Question 15: Sliding Block on Irregular Path
Step 1: The Physics Principle
Since the block starts from rest and comes to a halt, the net work done on the block is zero according to the Work-Energy Theorem.
$$ W_{gravity} + W_{friction} = \Delta K = 0 $$
Step 2: Calculating Work
Let the starting point be $A(0, -2)$ and the stopping point be $P(x, y)$.

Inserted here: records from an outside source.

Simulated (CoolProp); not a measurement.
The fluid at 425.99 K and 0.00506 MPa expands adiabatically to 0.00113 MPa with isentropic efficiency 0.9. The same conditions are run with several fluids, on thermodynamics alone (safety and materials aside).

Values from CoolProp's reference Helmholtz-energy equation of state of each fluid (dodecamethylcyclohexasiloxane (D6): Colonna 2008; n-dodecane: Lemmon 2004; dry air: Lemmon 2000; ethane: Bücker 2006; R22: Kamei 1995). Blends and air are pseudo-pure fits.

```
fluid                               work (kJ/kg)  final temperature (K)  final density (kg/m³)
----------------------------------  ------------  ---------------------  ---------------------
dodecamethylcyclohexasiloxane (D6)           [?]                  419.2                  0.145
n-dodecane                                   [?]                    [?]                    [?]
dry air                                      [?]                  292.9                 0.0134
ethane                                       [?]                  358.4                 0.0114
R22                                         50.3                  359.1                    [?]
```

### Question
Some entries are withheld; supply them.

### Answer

- Work by Gravity: $W_g = mg(y_i – y_f) = mg(-2 – y)$
- Work by Friction: For a path with negligible curvature ($a_c \approx 0$), the normal force is $N = mg \cos \theta$. The horizontal component of displacement is $dx = ds \cos \theta$. $$ W_f = \int -\mu N ds = \int -\mu (mg \cos \theta) \frac{dx}{\cos \theta} = -\mu mg x $$
Step 3: The Equation of Motion
Equating the sum of work to zero:
$$ mg(-2 – y) – \mu mg x = 0 $$
$$ -2 – y = 0.6 x $$
$$ y = -0.6x – 2 $$
We must find the point $(x,y)$ on the provided graph that satisfies this linear equation.
Step 4: Verification
Testing Option (b) $x=10$:
$$ y = -0.6(10) – 2 = -8 $$
The point $(10, -8)$ lies perfectly on the intersection of our calculated friction-work line and the graphical trajectory.